Qualifying quantitative risk

Let’s start with quantifying qualitative risk first.

Ages ago I was under pressure from some upper management to justify timelines, and I found a lot of advice about using risk as a tool not only to help managers see what they’re getting from the time spent developing a feature (i.e, less risk) but also to help focus what testing you’re doing. This was also coming hand in hand with a push to loosen up our very well defined test process, which came out of very similar pressure. I introduced the concept of a risk assessment matrix as a way of quantifying risk, and it turned out to be a vital tool for the team in planning our sprints.

Five by five

I can’t the original reference I used to base my version from, because if you simply google “risk assessment matrix” you’ll find dozens of links describing the basic concept. The basic concept is this:

Rate the impact (or consequence) of something going wrong on a scale of 1 to 5, with 1 being effectively unnoticeable 5 being catastrophic.  Rate the likelihood (or probability) of something bad happening from 1 to 5, with 1 being very unlikely and 5 being almost certain. Multiply those together and you get a number that represents how risky it is on a scale from 1 to 25.

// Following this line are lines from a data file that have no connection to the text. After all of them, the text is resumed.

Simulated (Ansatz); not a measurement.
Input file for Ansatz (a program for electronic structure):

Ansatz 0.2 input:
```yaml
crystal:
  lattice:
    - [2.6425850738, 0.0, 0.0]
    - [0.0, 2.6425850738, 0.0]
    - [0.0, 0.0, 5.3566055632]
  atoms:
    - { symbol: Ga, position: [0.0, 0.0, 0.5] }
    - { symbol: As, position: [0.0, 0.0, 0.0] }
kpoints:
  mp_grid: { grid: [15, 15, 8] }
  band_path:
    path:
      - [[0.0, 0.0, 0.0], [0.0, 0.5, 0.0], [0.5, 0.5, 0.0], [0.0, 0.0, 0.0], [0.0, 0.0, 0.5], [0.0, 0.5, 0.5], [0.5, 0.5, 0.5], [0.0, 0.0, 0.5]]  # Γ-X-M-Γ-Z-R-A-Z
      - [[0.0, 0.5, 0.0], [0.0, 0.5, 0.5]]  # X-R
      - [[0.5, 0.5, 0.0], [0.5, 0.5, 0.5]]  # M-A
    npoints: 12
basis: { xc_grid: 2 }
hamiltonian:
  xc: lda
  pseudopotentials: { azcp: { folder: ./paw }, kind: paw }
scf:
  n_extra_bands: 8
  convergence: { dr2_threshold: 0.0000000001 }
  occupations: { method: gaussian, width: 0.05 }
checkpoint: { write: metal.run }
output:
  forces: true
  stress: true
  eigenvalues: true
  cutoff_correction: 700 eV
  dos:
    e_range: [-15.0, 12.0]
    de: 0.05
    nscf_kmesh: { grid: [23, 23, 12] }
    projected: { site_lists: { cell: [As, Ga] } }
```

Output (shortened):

a 5x5 multiplication table, with low numbers labelled minimal risk and the highest numbers labelled critical risk

How many ambiguities and room for hand waving can you spot already?

Risk is not objective

One of the biggest problems with a system like this is that there’s a lot of room for interpreting what these scales mean. The numbers 1 to 5 are completely arbitrary so we have to attach some meaning to them. Even the Wikipedia article on risk matrices eschews numbers entirely, using instead qualitative markers laid out in a 5×5 look-up table.

The hardest part of this for me and the team was dealing with the fact that neither impact nor probability are the same for everybody. For impact, I used three different scales to illustrate how different people might react based on impact:

To someone working in operations:

  1. Well that’s annoying
  2. This isn’t great but at least it’s manageable
  3. At least things are only broken internally
  4. People are definitely going to notice something is wrong
  5. Everything is on fire!

To our clients:

  1. It’s ok if it doesn’t work, we’re not using it
  2. It works for pretty much everything except…
  3. I guess it’ll do but let’s make it better
  4. This doesn’t really do what I wanted
  5. This isn’t at all what I asked for

And to us, the developers:

  1. Let’s call this a “nice-to-have” and fix it when there’s time
  2. We’ll put this on the roadmap
  3. We’ll bump whatever was next and put it in the next sprint
  4. We need to get someone on this right away
  5. We need to put everything on this right now

You could probably also frame these as performance impact, functional impact, and project impact. Later iterations adjusted the scales a bit and put in more concrete examples; anything that resulted in lost data for a client, for example, was likely to fall into the maximum impact bucket.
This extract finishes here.